As investors have girded for tighter monetary policy, bond yields have jumped this year, with the yield on the 10-year Treasury note up to about 2.9 percent from 1.5 percent at the end of 2021.
That has particularly pressured tech and growth stocks, whose valuations rely on future estimated cash flows that are undermined when the investors can earn more on risk-free bonds. The Russell 1000 growth index has fallen some 20 percent so far this year.
Meanwhile, investor sentiment is dour. The percentage of individual investors describing their six-month outlook for stocks as "bearish" rose to 59.4 percent, its highest level since 2009, according to the latest weekly survey from the American Association of Individual Investors.
To be sure, after the market's recent slide, the Fed's actions could provide some comfort. Following the Fed's expected rate hike in March, the S&P 500 rallied more than 8% over the ensuing two weeks.
Investors will keep an eye on corporate results, after a mixed week of earnings from megacap companies. Reports from Pfizer, Starbucks and ConocoPhillips are due next week, among others.
With the calendar flipping to May, seasonality also looms as a possible factor for investors. The S&P 500's strongest six months of the year since 1946 have been November through April, when the index has risen an average of 6.8 percent, according to a CFRA note earlier in the week.

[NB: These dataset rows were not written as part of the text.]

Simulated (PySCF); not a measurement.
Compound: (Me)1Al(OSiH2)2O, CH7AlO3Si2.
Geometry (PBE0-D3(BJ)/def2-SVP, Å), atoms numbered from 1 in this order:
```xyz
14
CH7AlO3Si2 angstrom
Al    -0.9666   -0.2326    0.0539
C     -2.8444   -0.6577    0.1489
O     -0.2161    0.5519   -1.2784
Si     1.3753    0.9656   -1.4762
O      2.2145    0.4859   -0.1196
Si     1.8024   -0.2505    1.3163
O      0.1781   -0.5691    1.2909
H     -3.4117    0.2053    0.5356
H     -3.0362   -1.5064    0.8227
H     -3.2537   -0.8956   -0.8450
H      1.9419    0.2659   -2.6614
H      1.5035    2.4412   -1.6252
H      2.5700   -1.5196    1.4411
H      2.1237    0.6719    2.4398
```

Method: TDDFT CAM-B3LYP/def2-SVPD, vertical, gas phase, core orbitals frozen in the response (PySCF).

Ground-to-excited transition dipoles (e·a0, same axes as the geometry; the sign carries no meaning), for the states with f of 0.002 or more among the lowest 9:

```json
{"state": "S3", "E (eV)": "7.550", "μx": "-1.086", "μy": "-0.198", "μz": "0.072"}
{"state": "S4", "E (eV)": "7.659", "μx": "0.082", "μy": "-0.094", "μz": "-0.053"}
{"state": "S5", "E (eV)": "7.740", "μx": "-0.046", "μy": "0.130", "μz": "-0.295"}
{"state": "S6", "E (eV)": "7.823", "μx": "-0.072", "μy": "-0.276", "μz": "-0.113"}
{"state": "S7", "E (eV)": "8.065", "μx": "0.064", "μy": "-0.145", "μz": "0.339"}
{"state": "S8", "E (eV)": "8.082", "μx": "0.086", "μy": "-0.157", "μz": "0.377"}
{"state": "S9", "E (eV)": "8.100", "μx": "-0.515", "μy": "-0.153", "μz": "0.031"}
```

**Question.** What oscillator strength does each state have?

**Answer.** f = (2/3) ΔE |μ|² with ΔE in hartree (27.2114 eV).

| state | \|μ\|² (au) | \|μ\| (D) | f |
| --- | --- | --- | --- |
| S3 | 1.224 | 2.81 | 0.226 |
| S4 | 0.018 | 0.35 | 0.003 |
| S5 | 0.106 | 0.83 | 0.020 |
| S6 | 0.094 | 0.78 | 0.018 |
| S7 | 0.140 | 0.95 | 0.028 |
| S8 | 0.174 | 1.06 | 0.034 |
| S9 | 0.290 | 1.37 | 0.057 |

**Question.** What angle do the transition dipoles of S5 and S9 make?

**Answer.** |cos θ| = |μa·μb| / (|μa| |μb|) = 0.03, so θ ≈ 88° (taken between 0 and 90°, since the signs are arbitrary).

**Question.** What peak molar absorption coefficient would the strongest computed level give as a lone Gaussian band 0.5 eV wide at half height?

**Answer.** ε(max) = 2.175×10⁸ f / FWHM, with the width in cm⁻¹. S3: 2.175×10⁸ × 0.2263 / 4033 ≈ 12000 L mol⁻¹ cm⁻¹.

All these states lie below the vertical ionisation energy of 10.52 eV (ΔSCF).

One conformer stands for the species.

By comparison, the index has gained only 1.7 percent on average from May-October.
However, more recently, the trends have not been as strong. In the past five years, the S&P 500 has averaged a 7.2 percent gain in the May-October period versus 5 percent for November-April, according to a Reuters analysis.
"I don’t know how important seasonality is going to be this time around,” said Jack Ablin, chief investment officer at Cresset Capital Management.